Fels calls for tougher laws on mergers

Twenty years after the competition test that governs mergers was toughened, the architect of the changes, Professor Allan Fels, has called for more action to deter anti-competitive behaviour by large companies.

Twenty years after the competition test that governs mergers was toughened, the architect of the changes, Professor Allan Fels, has called for more action to deter anti-competitive behaviour by large companies.

Speaking at an event in Sydney to recall the 20 years of the merger test, Professor Fels said Parliament should consider tougher laws to deal with creeping acquisitions.

He also wants more effective laws on abuse of market power by large companies and powers to seek court orders for divestiture when they are proved to have abused their power.

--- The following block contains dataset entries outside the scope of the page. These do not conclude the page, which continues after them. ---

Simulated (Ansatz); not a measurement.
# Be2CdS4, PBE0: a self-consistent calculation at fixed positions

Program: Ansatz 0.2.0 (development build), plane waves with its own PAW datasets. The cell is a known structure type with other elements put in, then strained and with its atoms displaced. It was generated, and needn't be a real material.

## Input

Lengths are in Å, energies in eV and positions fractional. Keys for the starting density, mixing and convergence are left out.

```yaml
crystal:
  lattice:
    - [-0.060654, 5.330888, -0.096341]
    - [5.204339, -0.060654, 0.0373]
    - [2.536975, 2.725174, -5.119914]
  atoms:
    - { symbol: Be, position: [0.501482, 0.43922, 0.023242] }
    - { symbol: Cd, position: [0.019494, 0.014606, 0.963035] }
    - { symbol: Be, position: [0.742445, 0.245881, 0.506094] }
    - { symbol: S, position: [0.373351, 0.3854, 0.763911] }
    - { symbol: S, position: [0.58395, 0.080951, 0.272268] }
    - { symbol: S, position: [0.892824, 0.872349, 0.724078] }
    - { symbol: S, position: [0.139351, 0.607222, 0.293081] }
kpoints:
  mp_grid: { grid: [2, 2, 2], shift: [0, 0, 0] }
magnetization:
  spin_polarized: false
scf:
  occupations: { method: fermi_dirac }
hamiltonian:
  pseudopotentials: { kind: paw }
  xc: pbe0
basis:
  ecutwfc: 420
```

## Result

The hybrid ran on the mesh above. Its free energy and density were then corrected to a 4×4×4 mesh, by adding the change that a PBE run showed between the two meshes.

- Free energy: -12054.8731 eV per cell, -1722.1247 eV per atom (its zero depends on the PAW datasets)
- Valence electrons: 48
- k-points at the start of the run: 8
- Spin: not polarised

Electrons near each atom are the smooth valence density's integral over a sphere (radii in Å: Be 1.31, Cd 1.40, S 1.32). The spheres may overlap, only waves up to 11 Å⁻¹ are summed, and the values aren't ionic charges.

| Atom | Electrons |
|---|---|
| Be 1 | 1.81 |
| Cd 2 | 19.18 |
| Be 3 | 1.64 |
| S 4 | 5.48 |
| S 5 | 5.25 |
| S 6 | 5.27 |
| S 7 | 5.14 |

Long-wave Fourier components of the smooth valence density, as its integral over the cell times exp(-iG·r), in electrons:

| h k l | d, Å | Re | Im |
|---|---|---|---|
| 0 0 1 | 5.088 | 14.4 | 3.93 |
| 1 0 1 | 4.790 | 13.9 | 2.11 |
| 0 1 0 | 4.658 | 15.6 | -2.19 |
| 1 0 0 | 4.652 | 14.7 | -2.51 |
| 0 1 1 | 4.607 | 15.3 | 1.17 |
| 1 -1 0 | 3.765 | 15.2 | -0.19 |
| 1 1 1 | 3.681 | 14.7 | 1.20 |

His suggestions come as the Australian Competition & Consumer Commission undertakes a major investigation into whether the big two supermarkets, Woolworths and Coles, are misusing their market power to exploit suppliers. As chairman of the Trade Practices Commission and later the ACCC, Professor Fels was instrumental in convincing the government in 1993 to change the law so that mergers could be blocked if they were likely to lead to a substantial lessening of competition.

Before that, mergers were blocked only if a company would dominate the market.

The change, fiercely opposed by business, gave the ACCC teeth to block several mergers, though it has still allowed powerful duopolies to develop in supermarkets, hardware, airlines and packaging.

Now Professor Fels says it's time for more changes. For instance, when a large retailer buys a small shop in a town, the effect might be profound in the town, but would not fall foul of the current test which requires a substantial lessening of competition.

"It would be useful if the law more explicitly addressed creeping acquisitions," he said.

Under s46 of the Trade Practices Act, there is a requirement to prove that the company's actions were for the purpose of abusing their market power.

"Our system induces a cops and robbers mentality, where regulators are focused on finding emails and the like to prove the purpose," he said.

A change in the test would be significant for the supermarket suppliers who are alleging that the big two use their power to drive down prices of commodities such as milk. He also wants divestiture added to the armoury of penalties, though the penalty should be available only where a court has established abuse of market power.